Plans for a new £40M bridge across the Thames have been approved by Wandsworth Council.
Construction of the structure would follow a design competition, which will potentially be launched later this year.
The new pedestrian and cycle crossing would connect the Nine Elms district with Pimlico to the north. Its exact location is yet to be confirmed but the preferred options are close to the site of the new US Embassy.
The bridge is part of a £2bn infrastructure package transforming connections in Nine Elms, including two new Northern Line stops, two riverbus piers, remodelled streets based on cycle friendly Dutch designs and major upgrades to three existing rail stations including the Vauxhall interchange.
The bridge and other transport improvements will be funded from private Nine Elms developments, expected growth in local business rates income, and possibly sponsorship.
The planning approval follows a Transport for London feasibility study which indicated the bridge would cost around £40m, and potentially carry around 9,000 walkers and 9,000 cyclists a day.
A statement from Wandsworth said: “Plans for the design competition will now be finalised, and the official launch could take place in winter 2014.
“A shortlist would be selected in early 2015 and the winning design announced in spring the same year. A programme of public engagement would run alongside the competition so local communities can help shape the proposals as they develop.”
The final designs would need planning approval from Wandsworth and Westminster Councils, and sign off from the Mayor of London.

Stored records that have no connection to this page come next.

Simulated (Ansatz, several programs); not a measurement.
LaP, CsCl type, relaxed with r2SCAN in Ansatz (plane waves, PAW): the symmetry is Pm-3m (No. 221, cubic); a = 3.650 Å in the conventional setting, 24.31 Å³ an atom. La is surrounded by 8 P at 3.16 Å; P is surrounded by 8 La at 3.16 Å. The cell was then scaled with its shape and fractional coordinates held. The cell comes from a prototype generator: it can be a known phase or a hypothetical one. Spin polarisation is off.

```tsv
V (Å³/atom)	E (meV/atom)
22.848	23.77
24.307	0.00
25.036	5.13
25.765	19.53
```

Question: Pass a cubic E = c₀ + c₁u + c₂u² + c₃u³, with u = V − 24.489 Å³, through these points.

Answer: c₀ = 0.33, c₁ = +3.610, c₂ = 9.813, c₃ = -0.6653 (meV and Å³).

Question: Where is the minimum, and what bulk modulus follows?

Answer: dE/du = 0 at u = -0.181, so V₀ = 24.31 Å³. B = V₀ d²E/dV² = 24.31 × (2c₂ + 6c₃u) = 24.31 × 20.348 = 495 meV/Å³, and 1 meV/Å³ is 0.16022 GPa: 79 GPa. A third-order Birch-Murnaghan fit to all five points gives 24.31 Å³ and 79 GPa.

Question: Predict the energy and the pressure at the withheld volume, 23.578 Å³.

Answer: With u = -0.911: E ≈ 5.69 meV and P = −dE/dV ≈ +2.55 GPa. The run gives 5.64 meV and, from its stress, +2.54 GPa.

Wandsworth said it envisaged a two stage competition. Stage one would invite expressions of interest and require concept proposals, which would then be shortlisted down to around four entries. Stage 2 would develop these initial concepts in more detail, looking at the design intent, costs and engineering as well as impacts on public realm.
Ravi Govindia, leader of Wandsworth Council and co-chair of the Nine Elms Vauxhall Partnership, said: “The design will have to inspire and win the hearts of Londoners who are tremendously proud of their river and its heritage. It must work alongside the cutting edge modern architecture of Nine Elms as well as the elegant buildings on the north bank. There will be engineering feats to overcome and the landing points on both sides must integrate sensitively and effectively with their surroundings.”